Part of my ongoing ‘Directing your own online classes’ series. All articles can be found on this page.
This won’t be a very large post for now because I’m still discovering what good settings are. However, I’d like to share one important setting that had a very large impact on the quality of video screens. Because, honestly, when I started this adventure I didn’t know my stream quality was that bad…since I couldn’t see what the students could see. At least, I didn’t try to, which I should’ve, in hindsight.
I presumed that the quality I saw in OBS while streaming would be near that which the audience would see, and if not, obs would warn me if it couldn’t get the stream out “in time” because of possible network/bandwidth limitations. I knew that my bandwidth is an important factor, but I didn’t know that OBS simple tries its best giving the CPU ticks it can use for the encoding. If it does not have enough CPU power, it will simply try and spew out a VERY crappy video AND audio stream. In other words, my bottleneck happened BEFORE the network and in the PC itself and if that happens you don’t get any clear visual warning because what you see in the OBS preview/program window is even BEFORE it starts crunching on the CPU (i.e. encoding) (I presume. Correct me if I’m wrong).

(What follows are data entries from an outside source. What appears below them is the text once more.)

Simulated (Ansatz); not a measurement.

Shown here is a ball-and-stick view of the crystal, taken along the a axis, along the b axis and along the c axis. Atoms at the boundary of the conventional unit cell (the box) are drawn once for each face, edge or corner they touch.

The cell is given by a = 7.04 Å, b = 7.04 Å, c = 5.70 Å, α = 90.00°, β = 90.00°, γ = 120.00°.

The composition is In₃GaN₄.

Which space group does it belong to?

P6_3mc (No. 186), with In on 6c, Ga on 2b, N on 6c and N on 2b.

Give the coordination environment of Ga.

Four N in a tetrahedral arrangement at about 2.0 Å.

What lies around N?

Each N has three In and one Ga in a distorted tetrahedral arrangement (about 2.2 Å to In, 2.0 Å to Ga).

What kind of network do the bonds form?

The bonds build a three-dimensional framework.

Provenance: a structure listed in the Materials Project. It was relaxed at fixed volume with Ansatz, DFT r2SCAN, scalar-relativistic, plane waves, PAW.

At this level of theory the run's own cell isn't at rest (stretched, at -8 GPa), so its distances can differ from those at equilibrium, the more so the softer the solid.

Downscale the Output Resolution
So, the life safer in my case was changing the default “out (scaled) resolution”. This was set to Full HD (1920×1080) which is too high for my system (which is quite good IMO). I changed this to 720p (1280×720) and my audience immediately started applauding 😉
I can’t change it!?
If you get the following even when you’re not recording/streaming:
this is because the obs-ndi plugin is still active. So first disable that first by unchecking both checkboxes in Tools-> NDI Output settings:
You should now be able to change your output resolution!